Tuesday, December 22, 2009

The Violinist

The violinist argument fails for several reasons, mainly the fact that the intent of an abortion is to kill the fetus, not to terminate the pregnancy. However, it also fails because it assumes that it is morally permissible to unplug the violinist.

First of all, in this analogy you in no way caused the violinist to hook up to you. This attachment occurred against your will and "the society of music lovers" has in this case severely violated your rights. I would like to demonstrate in this post, however, how the common moral intuition in this case fails when scrutinized logically.

As I see it, the main reasons many people see unplugging the violinist as acceptable are twofold.

Firstly, being attached to the violinist is a huge pain in the neck. You need to stay in bed until the violinist recovers. I doubt many people would have the same sense of outrage if you could more or less go about your business. However, as I demonstrated yesterday, the right to life supersedes the right to liberty. Just like the intention of act of causing the avalanche, the intention of act of unplugging yourself is to regain your liberty and to "undo" the situation you have been unjustly placed in to.

The objection based on positive and negative rights will be addressed in the next section.

Secondly, the situation they are placed in is incredibly unjust, and unplugging is seen as merely returning to the situation prior your kidnapping in which the violinist was dieing of natural causes and you had no greater moral obligation towards him than towards a man on the other side of the planet. However, regardless of how this situation came to pass, we need to consider the present situation.

I will grant that the violinist lacks the positive right to life: the right to use your body; if you could unplug yourself without killing the violinist, I doubt anyone would object. Also, if the violinist were to approach you and demand your assistance, I would be the first to say that you have no obligation to come to his aid; this represents a situation in which you are passively letting the violinist die.

However, in the present situation, you are already hooked up to the violinist. As such, you cannot disconnect yourself because the violinist's death would be a direct result of your action; this is a situation in which you are actively killing the violinist. Because of this fact, the violinist's negative right to life comes into play, just as in the avalanche scenario. Regardless of how this situation came to pass, even though the violinist has no right to your body, your moral obligation to not kill (cause the death of) him takes over.

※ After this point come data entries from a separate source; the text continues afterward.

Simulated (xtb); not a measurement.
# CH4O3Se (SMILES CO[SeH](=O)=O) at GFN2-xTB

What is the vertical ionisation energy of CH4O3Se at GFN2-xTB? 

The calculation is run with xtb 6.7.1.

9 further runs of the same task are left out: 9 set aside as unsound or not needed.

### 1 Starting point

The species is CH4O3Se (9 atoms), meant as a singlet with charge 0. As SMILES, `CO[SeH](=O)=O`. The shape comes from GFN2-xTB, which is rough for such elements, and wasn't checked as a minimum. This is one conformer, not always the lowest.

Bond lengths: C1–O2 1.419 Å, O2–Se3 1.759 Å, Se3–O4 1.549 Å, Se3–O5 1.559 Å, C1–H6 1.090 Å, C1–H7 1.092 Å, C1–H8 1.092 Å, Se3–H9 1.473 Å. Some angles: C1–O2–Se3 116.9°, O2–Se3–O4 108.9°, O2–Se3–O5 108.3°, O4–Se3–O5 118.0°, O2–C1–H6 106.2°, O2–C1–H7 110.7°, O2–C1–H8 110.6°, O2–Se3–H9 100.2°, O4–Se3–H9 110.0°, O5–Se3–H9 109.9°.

I may seem like I'm repeating myself, but I want to make sure I have made my point in a way everyone can understand. It may seem counterintuitive that the society of music lovers could impart upon you an obligation that you didn't previously have, or impart upon the violinist a positive right he never had, but the point I'm trying to make is that the application of negative rights is more than adequate to show why unplugging yourself is wrong. Positive rights apply to inaction while negative rights apply to action. Many see the act of unplugging as merely choosing not to allow the violinist usage of your body, but that choice has already been made (I'm sure we can all agree that the society of music lovers have violated your rights).

Because unplugging the violinist is not an act of inaction, the violinist's negative right to live comes into play, and as such, it is immoral to unplug yourself.

However, because your intent was not to cause the violinist's death, in the current legal system of the United States would most likely charge you with manslaughter and not murder. In addition, if the violinist chose to be plugged in, unplugging would be justified as self-defense.

To sum up, while you have no moral obligation to remain plugged in, you do have an obligation not to act in such a way that said action leads to the death of an innocent human being.